A self-described “bond geek,” Devlin’s one big buy for 2016 is a 3.25%-coupon bond issued by Brazilian state-run oil company Petrobras, which matures in March 2017 and yields 12.25%. “Brazil is on the radar screen, but it’s not for the faint of heart,” he says.
Panelist Jeffrey Goldenberg, managing director and director of portfolio strategy with Goldman Sachs’ Investment Management Division, is more cautious. He says the current financial market volatility will be here “a fair bit longer,” although he points to a number of hopeful signs.
Led by employment growth, the U.S. will continue to be reasonably strong, as will Europe, says Goldenberg, who describes Europe as “an interesting value opportunity.”
“The European Central Bank will continue to be accommodative, with interest rates remaining low.”
Goldenberg, who expects that global inflation will remain low, thinks the U.S. will see approximately 2% GDP growth this year. “The S&P 500 will end the year modestly higher, anywhere from 2,025 to 2,100.” Interest rates will also move slightly higher, he predicts, with the Fed raising rates by 25 basis points two to four times in 2016. The U.S. dollar will continue to be strong relative to the euro and Chinese renminbi.
For Canada, Goldenberg expects modest economic growth overall. “Further, all commodities are in oversupply, and are especially challenged by China’s transition from an investment-led to a consumption-led economy.”
But he says the loonie has bottomed.
“The Canadian dollar has seen the worst, relative to the U.S. dollar, and should find a bottom over the course of the next six months as energy prices begin to improve,” says Goldenberg, who also expects energy prices to be higher by year’s end — anywhere from US$40 to US$50 per barrel. “That would be the commodity that has the best outlook over the shortest period of time,” he notes.
As for investments, says Goldenberg, “A moderate portfolio is likely to hopefully deliver returns in the low single digits. We expect stocks to do better than bonds over the coming year. Investors should have ample liquidity to take advantage of potential opportunities that develop over the year.”
The third panelist, Sproglit CEO Todd Buchholz, is a former White House director of economic policy. He notes the world economy was led for years by natural resources. “With commodities collapsing, that baton has to be passed to another segment of the economy. Consumers have to pick up the baton, and the retail sector has to start driving the world economy,” he says.

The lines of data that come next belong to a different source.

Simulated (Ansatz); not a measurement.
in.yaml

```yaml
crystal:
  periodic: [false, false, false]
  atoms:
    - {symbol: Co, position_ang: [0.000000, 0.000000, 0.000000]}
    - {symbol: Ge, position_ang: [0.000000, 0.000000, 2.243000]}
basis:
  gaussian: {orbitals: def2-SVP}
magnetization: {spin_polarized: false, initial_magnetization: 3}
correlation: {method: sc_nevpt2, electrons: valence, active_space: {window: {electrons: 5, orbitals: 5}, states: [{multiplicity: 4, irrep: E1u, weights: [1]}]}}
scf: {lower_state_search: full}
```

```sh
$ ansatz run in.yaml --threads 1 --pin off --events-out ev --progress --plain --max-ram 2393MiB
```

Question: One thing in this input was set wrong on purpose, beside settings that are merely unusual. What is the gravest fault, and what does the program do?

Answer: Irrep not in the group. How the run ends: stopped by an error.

“For 2016, investors should recognize that falling commodity prices, while creating great pain for Alberta and other parts of Canada, do provide upside for other segments of the economy. […] It’s a good thing Canada is part of NAFTA, because the U.S. and Mexico form one of the few regions in the world that’s enjoying decent growth.”
Buchholz says that as long as inflation stays low, interest rates can also remain low. “And as long as interest rates stay low, advanced economies will be able to crawl their way out of the financial ruins of December 2015 and January 2016.”